Law enforcement agencies in some countries offer compilations of statistics for various types of crime.
Two major methods for collecting crime data are law enforcement reports, which only reflect crimes that are reported, recorded, and not subsequently canceled; and victim study (victimization statistical surveys), which rely on individual memory and honesty. For less frequent crimes such as intentional homicide and armed robbery, reported incidences are generally more reliable, but suffer from under-recording; for example, no criming in the United Kingdom sees over one third of reported violent crimes being not recorded by the police. Because laws and practices vary between jurisdictions, comparing crime statistics between and even within countries can be difficult: typically only violent deaths (homicide or manslaughter) can reliably be compared, due to consistent and high reporting and relative clear definition.
The U.S. has two major data collection programs, the Uniform Crime Reports from the FBI and the National Crime Victimization Survey from the Bureau of Justice Statistics. However, the U.S. has no comprehensive infrastructure to monitor crime trends and report the information to related parties such as law enforcement.

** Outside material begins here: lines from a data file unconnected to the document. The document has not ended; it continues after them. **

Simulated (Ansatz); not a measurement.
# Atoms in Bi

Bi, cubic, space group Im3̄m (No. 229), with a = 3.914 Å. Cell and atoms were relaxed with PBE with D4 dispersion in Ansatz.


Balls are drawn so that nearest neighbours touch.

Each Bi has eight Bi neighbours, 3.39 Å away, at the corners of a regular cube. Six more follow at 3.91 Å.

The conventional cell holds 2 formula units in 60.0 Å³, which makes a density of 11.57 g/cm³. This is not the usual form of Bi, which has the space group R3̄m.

Research using a series of victim surveys in 18 countries of the European Union, funded by the European Commission, has reported (2005) that the level of crime in Europe has fallen back to the levels of 1990, and notes that levels of common crime have shown declining trends in the U.S., Canada, Australia and other industrialized countries as well. The European researchers say a general consensus identifies demographic change as the leading cause for this international trend. Although homicide and robbery rates rose in the U.S. in the 1980s, by the end of the century they had declined by 40%.
However, the European research suggests that "increased use of crime prevention measures may indeed be the common factor behind the near universal decrease in overall levels of crime in the Western world", since decreases have been most pronounced in property crime and less so, if at all, in contact crimes.